Senator KERNOT —My question is directed to the Minister representing the Treasurer. I refer the minister to the 1994 Reserve Bank annual report. The report notes that the margins on variable rate home lending are `especially attractive' to banks, and that competition `so far has done little to whittle away these high returns'. Translated, I think that means that ordinary Australians are paying too much for home loans. The report goes on to say:

Interestingly, most banks have set and held similar rates on these loans.

If such a coincidence of pricing occurred in other industries, would it not be regarded as a little suspicious? Would the minister say that the Reserve Bank report has identified what could only be described as a market failure in the housing loan market? What is the government planning to do to back up the Prime Minister's call to the banks to absorb most of the interest rate rise in their margins?


Senator COOK —I thank Senator Kernot for a fair question, although I think it is a question that would repay a little more detailed reading of the Reserve Bank's annual report, with due respect to Senator Kernot. It happens that I do have some notes from the Treasurer on this very subject. Perhaps I should turn to them.

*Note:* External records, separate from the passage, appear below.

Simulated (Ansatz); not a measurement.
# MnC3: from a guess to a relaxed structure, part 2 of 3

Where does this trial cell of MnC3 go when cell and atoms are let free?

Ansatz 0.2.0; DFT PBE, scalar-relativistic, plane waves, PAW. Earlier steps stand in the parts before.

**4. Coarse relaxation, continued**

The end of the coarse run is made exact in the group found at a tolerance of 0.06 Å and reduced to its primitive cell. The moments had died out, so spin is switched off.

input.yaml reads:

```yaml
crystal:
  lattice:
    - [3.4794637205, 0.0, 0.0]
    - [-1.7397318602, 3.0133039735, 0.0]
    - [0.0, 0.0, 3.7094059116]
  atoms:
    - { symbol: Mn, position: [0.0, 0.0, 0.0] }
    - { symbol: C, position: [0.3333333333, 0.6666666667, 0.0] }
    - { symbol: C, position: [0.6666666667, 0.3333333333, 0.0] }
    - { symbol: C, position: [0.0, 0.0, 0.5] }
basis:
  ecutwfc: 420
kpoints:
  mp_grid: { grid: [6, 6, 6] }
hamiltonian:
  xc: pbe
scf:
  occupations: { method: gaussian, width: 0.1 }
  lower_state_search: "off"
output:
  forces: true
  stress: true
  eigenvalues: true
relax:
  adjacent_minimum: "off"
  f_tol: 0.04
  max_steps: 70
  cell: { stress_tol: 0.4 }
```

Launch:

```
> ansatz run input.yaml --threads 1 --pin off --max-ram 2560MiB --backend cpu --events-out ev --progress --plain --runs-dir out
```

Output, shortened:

  To get a representative picture of banks' overall margins, it is necessary to look at average interest rates received and paid. It is not sufficient simply to subtract a deposit rate from a lending rate, as this does not take into account the long duration of loans and deposits. The figures quoted on new deposits, for example, do not reflect what a bank is still paying on its longstanding deposits which are often fixed at higher rates. A better measure is the banks' domestic interest rate spread. This is the difference between the average interest rate received on all loans and investments, including non-accrual loans, and the average interest rate paid on deposits, including non-interest bearing accounts.

  The Reserve Bank's annual report notes that there has been a slight downward trend in the margin between the average interest rate charged for loans and the average interest rate paid on deposits. That is a finding in the Reserve Bank's annual report that is supported by several other such examinations since 1990.

  The other factors in this consideration should be that all the banks, fairly uniformly, suffered a sharp fall in profits over the 1990s, badly affecting their shareholders. As well, housing rates in Australia are now at their lowest for many years, and obviously customers have clearly benefited from that. Housing rates have not moved upwards since the change in the cash rate of last week, so housing rates still are at the same levels as they were before.

  The next point I should make is that it is difficult to make accurate comparisons between banks' margins in Australia and those overseas, given the limited data and widely differing financial systems. Allowing for those differences, if we do make a best analysis of how we perform in our banking system compared to other countries, Australia comes in the middle of a comparative group of other countries.

  The extent to which domestic margins are higher than overseas margins for Australian banks reflects in part the higher cost structure for Australian banks. One of the factors that that is due to is the extensive branch network over the massive geographical land mass that they have to retain in Australia. I must also point out that all major banks are currently restructuring to reduce costs and improve efficiencies.

  The Australian banking system is highly competitive, as indicated by various fee free or low fee offers that they make, as indicated by new products on offer to bank customers themselves. I think that is going to be underpinned to some extent by the entry of foreign banks as well. In addition, by ensuring that banks disclose the terms and conditions to customers when they make their banking decisions, the code of banking practice will operate to increase competition further, placing downward pressure on margins.

  As to the question of whether this is market failure, I point to that part of the Treasurer's advice that this is still a competitive banking system and that steps have been taken by the government to ensure that it is. I think the steps taken by the Prime Minister to encourage the banks not to increase interest rates in view of the change in the cash rate represents exactly the right sort of jawboning that a government should do in a free enterprise economy like this where we have a competitive banking system.


Senator KERNOT —Mr President, I ask a supplementary question. I am sorry to say that a lot of the minister's answer was irrelevant. I am talking about variable rate home lending.


Senator McMullan —So was he.


Senator KERNOT —No, he was not. He was concentrating on a whole lot of other things as well. If competition is working, why do we have most banks setting and holding similar rates on these loans and simply pretending that competition exists because they give a few special offers on housing in top-up mortgage concessions?


Senator COOK —With regard to the first jibe from Senator Kernot, can I say that I was talking about those issues, too, but I did not selectively separate out one element of a bank's activities and pretend that that can be insulated from all other elements of a bank's activities. We must look at the broad spread, and I was making that point.

  As any television viewer or newspaper reader would know, there is competition between banks for mortgagees' trade at present. One advertisement that I can call to mind depicts swimming pools, cars and other things stacked on top of a house in order to attract customers through the door. There is a whole range of other types of competition. As the advice from the Treasurer that I have given indicates, there is a competitive ethic working here. One always has to be careful to ensure that we encourage even greater competition, and that is what this government has done.